Tuesday, 26 April 2011

The Exam Blog - Part 5

The title of this blog is stupid at best. I briefly thought it would be funny to have one of those scenarios where you release 4 chickens into a school and paint the numbers 1,2,3,5 on them. Then everyone keeps looking around for a fourth chicken that doesn't exist. ha ha ha. Anyways it took me all of 10 seconds to realize this was a terrible idea but I decided to leave it be and explain my train of thought. I also thought that in the time it took me to write this, my mind would come up with something interesting to talk about for this post...if you're curious, it did not. Imma go drink a Red Bull and I'll get back to you on this one. 

Being a pilot in one of those air races is the only profession where shitting your pants is accepable on the job. Although I'm pretty sure Senator Robert Byrd is incontinent.

"THAT. IS NOT. GOOD. POLITICS.  ..aw dang, I gone and pooped myself again."

I noticed a forum topic today regarding writer's block. I think because I'm still in the honeymoon phase of blogging I haven't had to experience this yet. It seems as far as blogs go content should be easy to come by. Off the top of my head here's a few examples that I can think of help shake off a writers block.

1) StumbleUpon - spend 15 minutes stumbling through sites and you're bound to find something worth commenting on

2) Reviews - movies, books, TV shows, food, music, you name it. Everybody has favorites, write about it!
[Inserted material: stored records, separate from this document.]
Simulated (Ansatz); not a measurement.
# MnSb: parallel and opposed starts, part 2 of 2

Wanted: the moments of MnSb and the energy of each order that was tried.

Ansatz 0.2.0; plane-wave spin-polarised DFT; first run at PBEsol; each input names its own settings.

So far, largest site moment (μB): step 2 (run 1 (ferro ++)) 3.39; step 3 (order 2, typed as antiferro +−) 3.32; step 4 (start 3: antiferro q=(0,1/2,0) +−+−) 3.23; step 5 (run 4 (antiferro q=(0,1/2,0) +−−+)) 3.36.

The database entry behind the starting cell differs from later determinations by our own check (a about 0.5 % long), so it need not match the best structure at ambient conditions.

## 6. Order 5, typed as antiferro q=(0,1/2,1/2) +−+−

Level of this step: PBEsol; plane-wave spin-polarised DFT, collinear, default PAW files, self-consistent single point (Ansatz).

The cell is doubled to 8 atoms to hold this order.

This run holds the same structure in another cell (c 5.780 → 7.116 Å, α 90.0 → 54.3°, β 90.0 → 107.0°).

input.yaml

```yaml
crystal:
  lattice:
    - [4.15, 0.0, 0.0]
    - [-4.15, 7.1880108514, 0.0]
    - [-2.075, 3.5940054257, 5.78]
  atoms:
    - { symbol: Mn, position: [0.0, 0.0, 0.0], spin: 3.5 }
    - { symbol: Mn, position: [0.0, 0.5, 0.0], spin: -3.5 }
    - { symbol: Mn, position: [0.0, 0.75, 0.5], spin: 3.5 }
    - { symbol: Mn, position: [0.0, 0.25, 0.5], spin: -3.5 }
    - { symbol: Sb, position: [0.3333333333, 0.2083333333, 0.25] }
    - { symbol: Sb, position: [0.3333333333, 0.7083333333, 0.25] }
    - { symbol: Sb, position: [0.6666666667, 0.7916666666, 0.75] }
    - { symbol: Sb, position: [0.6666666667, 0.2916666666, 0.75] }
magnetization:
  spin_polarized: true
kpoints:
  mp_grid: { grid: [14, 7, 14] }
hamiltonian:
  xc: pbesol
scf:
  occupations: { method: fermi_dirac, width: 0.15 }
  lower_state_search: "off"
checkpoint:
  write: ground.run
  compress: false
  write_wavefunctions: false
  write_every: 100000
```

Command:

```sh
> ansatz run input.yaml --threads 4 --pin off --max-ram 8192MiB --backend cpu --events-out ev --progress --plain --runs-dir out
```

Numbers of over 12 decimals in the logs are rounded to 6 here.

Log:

3) Dear Diary - just pick a day from your week and write about it. If your life is boring, feel free to make something up, chances are no one will know the difference.

4) Steal Content - we're writing blogs here, not New York Time's articles. Unless you're that worried about your mom or best friend calling you out on source material.

5) Outsource - I sujest India, chances are the grammer will be slightly better than the Chinese alternative. This is particularly useful if your blog is centered around how to fix Windows 7 issues. 

6) Booze - I still need to test this out but I'm sure it'll work. Just drink untill you feel inspiration. When drunk, inspiration can sometimes feel like you have to pee. If you pee yourself while blogging please link it to me and I'll send you a free pair of pants. 

7) Give Up - If you're still scratching your head at this point you may as well throw in the towel. There's nothing shameful about this, the important thing is that you tried. I'm sure you have lots of other skills like eating T.V dinners and pretending like you're good at Jeopardy.


  1. I like your blog and appreciate the help from the forum!

  2. Thanks Julie! I do what I can :)

  3. Love your refreshing humor (read: not a blog about Etsy). <3

  4. Maybe I'm reading it wrong but I'm not sure what Etsy is :S

    Google told me it was a website that sells handmade supplies?

  5. Hahah!! Make stuff up...why not!! The drunk one would certaintly be a good read. I'm not sure how readable it would be but surely that's half the fun!